Combining it with one more compactron that comprises a pentagrid section (converter) and an r.f. pentode (i.f. amplifier), we can put together a tiny, two-compactron radio. In fact, G-E engineers have done just this. The two compactrons shown to the right in Fig. 1, do the work or five conventional miniatures shown to the left in the same photograph. Equivalent diagrams for these units appear just below the tubes and compactrons themselves. A developmental mode of the radio, beside its cabinet, appears in Fig. 3.
The manufacturer believes that the advantages which will make compactrons attractive include the following: they will be smaller than tubes, will outperform tubes and transistors, will feature high reliability and life, and will be less expensive than either tubes or transistors. In a stereo hi-fi amplifier, 7 compactrons will do the work of 10 tube or 26 transistors. In the home radio mentioned, 2 compactrons are equivalent to 5 tubes or 7 transistors. In a black-and-white TV receiver, 10 compactrons will match 15 tubes and 3 diodes or 24 transistors and 11 diodes.
From the foregoing, a compactron simply would appear to be
a single-envelope device in which the technique of housing as
many tube functions as possible has been advanced to on exceptional
degree. Yet this definition does not take into account all the
distinguishing features that make compactron design possible.
It also fails to account for the fact that some single-function
units are included in the compactron line. To understand this
advance in vacuum-tube technology broadly, we must explore specific
characteristics one at a time.
Beginning at the bottom, we find that the all-glass envelope is designed around a 12-pin circle whose diameter is 3/4 of an inch, larger than that of any conventional tube type. The number of pins, of course, is to take care of multi-function types, but the circle offers advantages even where single-function units are involved. The device will be solidly seated, and it adapts well to printed wiring in that there is adequate space to make connections to all pins. By assigning heater connections to pins 1 and 12, there is space to bring heavier printed wiring to these points if it should be necessary to carry higher current.

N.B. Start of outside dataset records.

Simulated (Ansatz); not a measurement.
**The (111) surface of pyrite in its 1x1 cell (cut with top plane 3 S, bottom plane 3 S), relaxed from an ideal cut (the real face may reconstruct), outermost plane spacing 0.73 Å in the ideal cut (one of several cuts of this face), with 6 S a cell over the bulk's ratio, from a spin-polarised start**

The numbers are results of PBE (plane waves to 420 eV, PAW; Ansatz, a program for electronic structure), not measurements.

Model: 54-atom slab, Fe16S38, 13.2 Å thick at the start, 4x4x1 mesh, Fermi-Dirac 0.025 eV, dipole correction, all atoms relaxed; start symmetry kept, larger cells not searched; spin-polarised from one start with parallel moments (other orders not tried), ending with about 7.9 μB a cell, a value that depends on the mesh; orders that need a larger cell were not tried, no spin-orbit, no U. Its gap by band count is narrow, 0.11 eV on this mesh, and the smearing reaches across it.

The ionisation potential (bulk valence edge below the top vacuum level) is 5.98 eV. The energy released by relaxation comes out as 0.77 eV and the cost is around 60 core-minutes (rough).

The wide 12-pin circle also provides a good foundation (or supporting internal structures. For the most part, points of support fall directly under the electrodes to which they are attached. In addition, the extra spacing between pins makes welding of internal connections easier, therefore more reliable. Simplified fabrication wll be passed on to compactron users in the form of reduced costs. The development or interelectrode shorting or microphonism during use would appear to be reduced.
The compactrons thus far developed use a T-9 bulb with a diameter of 1 1/8 inch, allowing space for multi-function structures. While bulb height will vary, it will be kept down by reason of the fact that the exhaust tip. which usually extends about 5/16 inch above the top of a standard miniature, is placed at the bottom of the compactron between the pins, where it is not wasting space. Thus a receiver designer would have to allow considerably less height, for the most part, than he would for conventional tubes. Compare the height of the compactrons in Fig. 1 with that of the tubes they replace. With a shorter unit, the space occupied will approximate a compact tube.
In some cases, like that of a single-function, horizontal-deflection amplifier now being developed, an envelope with a wider diameter (1 1/2 inch, in this case) may be used. However, the pin circle will be unchanged. The wider bulb permits higher power dissipation. Even with the standard diameter, the width permits an interesting possibility. Flexibility in design and other manufacturing advantages may sometimes be obtained by disposing internal structures horizontally, as in Fig. 2, instead of using the vertical mounting common to most tubes. Horizontal mounting also often retains the desirable feature of low tube height.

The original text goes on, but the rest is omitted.